Faith and Financial Recklessness

by Conrad Martin, Director of Finance

I personally believe that if a church project is of God, the money will be there to make it happen.  Throughout history, God has done miraculous things to further the kingdom, so shouldn’t we believe that will happen in our church projects?  Some have labeled this idea as “taking a leap of faith.”

I’m torn, though, when I read stories of churches that began a project without the money to finish that ended with tragic financial outcomes.  Was the project not of God?  Did those churches not have enough faith?

Some churches begin building projects with donor pledges covering the amount not already raised.  In most cases these pledges are a legally binding contract.  What if the donor loses his or her job?  What if the donor passes away?  Does the church really want to get into a legal battle with a church member?  But what if the church really needs that money to survive?

Karl Vaters of ChristianityToday.com states that “for every church that started a ministry they couldn’t afford and saw the money come in after the fact, there may be 100 churches that went bankrupt and/or closed their doors when the needed money didn’t materialize.”  Wow!  That should give any church leader pause before starting a project.

Christians are called to be good stewards of the resources God has given them.  For me, the key words in that statement are “God has given them.”  Is it possible to be a good steward of something God hasn’t given you?  Vaters goes on to state that “spending money you don’t have isn’t faith, it’s bad stewardship.”

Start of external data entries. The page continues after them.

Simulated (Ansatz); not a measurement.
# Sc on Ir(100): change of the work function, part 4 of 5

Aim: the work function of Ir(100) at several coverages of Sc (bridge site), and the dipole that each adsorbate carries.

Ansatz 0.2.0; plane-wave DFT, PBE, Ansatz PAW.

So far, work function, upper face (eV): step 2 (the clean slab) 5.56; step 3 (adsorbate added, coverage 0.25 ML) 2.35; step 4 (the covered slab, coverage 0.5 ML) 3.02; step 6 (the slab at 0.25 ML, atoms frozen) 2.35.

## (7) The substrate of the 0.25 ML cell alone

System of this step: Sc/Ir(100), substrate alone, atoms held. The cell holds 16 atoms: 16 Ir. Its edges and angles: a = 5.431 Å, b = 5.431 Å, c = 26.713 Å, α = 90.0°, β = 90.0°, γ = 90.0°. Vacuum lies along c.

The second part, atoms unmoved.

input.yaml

Can we take a cue from Luke 14:28-30 (NIV)?  “Suppose one of you wants to build a tower. Won’t you first sit down and estimate the cost to see if you have enough money to complete it?  For if you lay the foundation and are not able to finish it, everyone who sees it will ridicule you, saying, ‘This person began to build and wasn’t able to finish.’”  Although Jesus was talking about counting the cost of discipleship, this passage also makes sense in counting the cost of starting a new ministry.

Let me re-examine my first statement: if the project is of God, the money will be there to make it happen.  Yes, the order is correct in this sequence: “the money will be there” comes first.  “To make it happen” comes second.

I’m not arguing against congregations taking out a mortgage on their church properties; some would label buying a church building as investing rather than spending.  Counting the cost does mean discerning questions like these (and others) ahead of time:

  • Have the church leaders counted the cost before taking that leap of faith?
  • What is the percentage of the mortgage to the value of the property? Is it a sound financial move?
  • Did you seek wisdom and advice from others outside your congregation?
  • What is the plan should the funds needed for completing the project dry up or funds in-hand not be enough to make the next payment?
  • Have you put too heavy of a financial burden on your own members?
  • As a last resort, can the congregational survive losing its building?